On Dec. 15, Reston Association Land Use Attorney John McBride presented this rendering of the proposed location of a road that would connect American Dream Way and Isaac Newton Square, which would adversely impact the Hidden Creek golf course.
Reston The Reston Association adopted a resolution that opposes a new road the county has planned north of the Wiehle-Reston East metrorail station out of concern that it runs right through the Hidden Creek Country Club’s golf course.
“For those of us paying attention, [the road] stood out like a sore thumb,” says Connie Hartke, president of Rescue Reston, an organization that opposes redevelopment of the Reston National Golf Course, the other golf course located in Reston.
The plan laying out the road, the Reston Master Plan Special Study, was amended and adopted by the Fairfax County Board of Supervisors on June 2, 2015. The study began in 2009 to include changes into the Fairfax County Comprehensive Plan, which would guide the redevelopment of Reston. This included areas around the new Reston Silver line metro rail stations, the Dulles Toll Road and other residential neighborhoods and commercial areas.
The plan calls for the county to construct roadway network improvements that would provide alternative routes for traffic to drive around transit station areas and reduce congestion.

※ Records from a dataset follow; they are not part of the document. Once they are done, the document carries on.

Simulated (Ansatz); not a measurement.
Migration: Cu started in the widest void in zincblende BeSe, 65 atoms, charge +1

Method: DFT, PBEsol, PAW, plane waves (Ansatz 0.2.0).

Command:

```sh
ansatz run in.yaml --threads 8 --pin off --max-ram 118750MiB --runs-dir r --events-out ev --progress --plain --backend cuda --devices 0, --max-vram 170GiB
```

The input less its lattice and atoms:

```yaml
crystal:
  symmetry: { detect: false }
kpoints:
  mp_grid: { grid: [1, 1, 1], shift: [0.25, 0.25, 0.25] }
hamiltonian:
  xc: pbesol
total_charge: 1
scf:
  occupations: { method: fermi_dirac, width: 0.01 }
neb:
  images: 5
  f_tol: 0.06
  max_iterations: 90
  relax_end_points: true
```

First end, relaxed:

The connection being challenged in the plan is a new road that would bridge American Dream Way and Isaac Newton Square just north of the Wiehle-Reston East station. However, portions of the Hidden Creek Country Club’s 18-hole golf course sit in between the two roads— American Dream Way to its west and Isaac Newton Square to its east.
“I hope that any property owner has learned that Reston stands unified about its green, recreational space,” says Hartke.
THE RA RESOLUTION states that Reston has been a golf course community since its inception in 1961 and that the Hidden Creek and Reston National golf courses are an essential element
of Reston because of their integration into Reston’s natural open space areas and because of
the active recreational opportunities they provide.
The disruption to the golf course seems to be a mistake, especially given that a provision listed in the plan backs the community’s desire to preserve its golf courses.
“The Reston National and Hidden Creek Country Club golf courses are planned for private recreation use, more specifically to remain as golf courses,” the provision reads.
Also, the road is not mapped out to interfere with the course. Still, the RA does not think the road is possible without running directly into the course.
“The plan shows that connection as swinging down, not impacting the golf land-use … basically running parallel to the W&OD [Washington & Old Dominion Trail],” Reston Association Land Use Attorney John McBride said during a presentation at an RA Board of Directors meeting on Dec. 15. “Anyone that’s walked along there or seen that knows that really can’t be done. There’s no way you can make that connection without disturbing three holes of that golf course.”
The resolution concludes by saying the RA does not support any future grid of streets road connection between American Dream Way and Isaac Newton Square, because it will adversely impact the Hidden Creek golf course.
“We just want to make sure it’s out in the open that there is a discrepancy,” Larry Butler, the RA’s senior director of Parks, Recreation and Community Resources.
The RA was engaged in the process for the plan, but Butler does not recall ever attending a meeting where the road connection issue was discussed.
“The board wanted to essentially make a statement that we want to keep the golf courses in Reston because we think they’re important and that this recommendation in the comprehensive plan flies in the face of that because the road cannot be constructed without impacting the course,” says Butler.
But the implementation of all elements of the plan are not guaranteed. The grid of streets will be constructed as developments are approved by the county.
“It’s not an implementation plan, it’s a conceptual plan,” says Tom Biesiadny, director of the Fairfax County Department of Transportation. “All of the implementation pieces have to be worked out as individual development cases to move forward.”
And the golf course has not submitted any proposals for redevelopment, according to Biesiadny. Neither the golf course nor its parent company responded to inquiries from the Connection.
RESIDENTS OF RESTON who are concerned about the golf course can rest assured knowing the course is zoned for private recreation and any requests for rezoning must undergo public hearings by the county’s Planning Commission and the Board of Supervisors.
Both attorneys for Rescue Reston and the Reston Association are monitoring for any proposals to redevelop the courses.
“There’s going to be opportunities for the community to come in on any of the proposals that might be coming forward for consideration,” says Biesiadny.